Amazon’s ambitions will push delivery drones’ battery lives to the limit and maybe beyond

Last week, Amazon announced a partnership with the UK Government to explore how to enable the delivery of parcels by small drones. Crucially, the UK has agreed to let Amazon test “beyond line of sight operations” in rural and suburban areas (a mode of operation that isn’t yet allowed in the US), as well as sensor performance to make sure the drones can identify and avoid obstacles, and flights where one person operates multiple highly-automated drones.

The ultimate aim is for Amazon to cut delivery costs and speed up delivery times by giving drones as much as autonomy as possible. Amazon is seeking to win regulatory approval for its Prime Air delivery system, which is designed to safely get packages up to five pounds to customers in 30 minutes or less using small drones.
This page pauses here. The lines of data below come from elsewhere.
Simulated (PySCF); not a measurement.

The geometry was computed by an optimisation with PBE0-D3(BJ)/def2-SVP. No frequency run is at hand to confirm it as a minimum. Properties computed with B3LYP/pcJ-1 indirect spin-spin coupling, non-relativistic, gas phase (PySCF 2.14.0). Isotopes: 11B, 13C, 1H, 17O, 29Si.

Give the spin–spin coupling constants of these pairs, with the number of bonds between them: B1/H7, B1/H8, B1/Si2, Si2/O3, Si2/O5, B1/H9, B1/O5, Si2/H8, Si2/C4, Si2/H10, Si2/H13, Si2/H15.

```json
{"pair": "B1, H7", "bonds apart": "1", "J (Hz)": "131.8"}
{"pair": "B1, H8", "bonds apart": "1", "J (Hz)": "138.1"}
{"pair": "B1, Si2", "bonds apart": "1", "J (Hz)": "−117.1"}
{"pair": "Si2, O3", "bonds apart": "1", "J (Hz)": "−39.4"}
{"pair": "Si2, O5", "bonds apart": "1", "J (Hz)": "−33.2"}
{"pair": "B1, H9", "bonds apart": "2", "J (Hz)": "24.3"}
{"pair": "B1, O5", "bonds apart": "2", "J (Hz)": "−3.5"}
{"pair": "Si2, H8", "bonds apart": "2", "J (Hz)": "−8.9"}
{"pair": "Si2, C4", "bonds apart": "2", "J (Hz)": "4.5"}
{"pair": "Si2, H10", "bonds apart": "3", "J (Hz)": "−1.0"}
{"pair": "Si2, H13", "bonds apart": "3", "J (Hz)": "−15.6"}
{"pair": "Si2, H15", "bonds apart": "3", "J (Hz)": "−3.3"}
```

But regulation is not the only obstacle. Although the enabling connectivity technologies for such drones exist today, they will eat into the limited battery power that is available for actually flying the drone. Unless battery technology makes some major leaps forward, delivery drones may be limited to journeys of just a few miles, implying Amazon will need a vast network of drone delivery stations.

The UK Government sees the Amazon trial as an opportunity to help it identify the operating rules and safety regulations needed to help move the drone industry forward. But Amazon has already proposed that drones operating beyond line of sight will need to be equipped with some advanced and demanding technologies: geospatial data for safe separation from known hazards; online flight planning and management; a reliable internet connection, collaborative vehicle-to-vehicle (V2V) sense-and-avoid (SAA) systems, and non-collaborative sensor-based sense-and-avoid systems. These capabilities are further detailed in the “Best class” shown in the table below, drawn up by Amazon.

amazon drones

To meet its own requirements, Amazon will need to address the following five key connectivity challenges without asking too much of drone’s batteries:  

  1. Maintaining an internet connection: Although they won’t be controlled directly by a human operator, the delivery drones will need to able to receive air traffic control information and instructions in real time. For example, the airspace regulator may want to instruct all drones to stay out of a specific geographic area because a helicopter is coming into land. Unless regulators set aside dedicated spectrum, drones will probably have to use a combination of Wi-Fi networks and cellular networks to maintain this internet connection. This will make them vulnerable to network congestion, as well as eating into battery power. The deployment of new low power, wide area (LPWA) networks will certainly help, but a key question for the UK trial is how long a drone can safely be without an internet connection. Amazon envisions that the drones would also use the Automatic Dependent Surveillance – Broadcast (ADS–B) system to periodically broadcast the drone’s location, enabling it to be tracked.
  1. Managing intermittent GPS connections:  Delivery drones will use GPS signals to establish their exact location, but these signals depend on a line of sight between the GPS satellites and the drone. Tall buildings, extreme weather and landscape features, such as canyons, can interfere with these signals and GPS consumes a lot of battery power, as players of Pokemon Go will attest. A key question is how often drones will need to check their location via GPS.
  1. Drone-to-drone communication: In time, the air could be buzzing with a wide range of commercial and leisure drones, delivering parcels, taking photographs, monitoring property and, eventually, even carrying human passengers. These drones will need to be able to automatically avoid each other using vehicle-to-vehicle systems. Such systems will rely on very frequent exchanges of information (multiple times per second) between vehicles using short-range wireless technologies, which will also consume considerable battery power.
  1. Obstacle avoidance: Drones will also need to be able to avoid obstacles, such as trees and birds, that aren’t transmitting wireless signals. This is why Amazon sees the need for “non-collaborative sensor-based sense-and-avoid systems”. Again, such sensors will need to be as frugal as possible with battery life.
  1. Establishing standardized protocols:  To limit the number of technologies a drone will need to support and enable manufacturers to achieve economies of scale, the drone industry needs to agree and adopt standardized protocols for the systems outlined above. At a conference in the US last year, Gur Kimchi, vice president of Amazon Prime Air, highlighted the urgent need for standards. “Imagine the internet without HTTP and TCP/IP,” Kimchi said, according to the Washington Post. “That’s basically where we are now. So we’re putting our foot down, and we’d like everybody to feel an urgent need to come together and create these standards and adapt them.” In practice, Amazon’s push to develop its own delivery drones suggests it is seeking to establish de facto standards in the hope that the rest of the industry will then adopt them.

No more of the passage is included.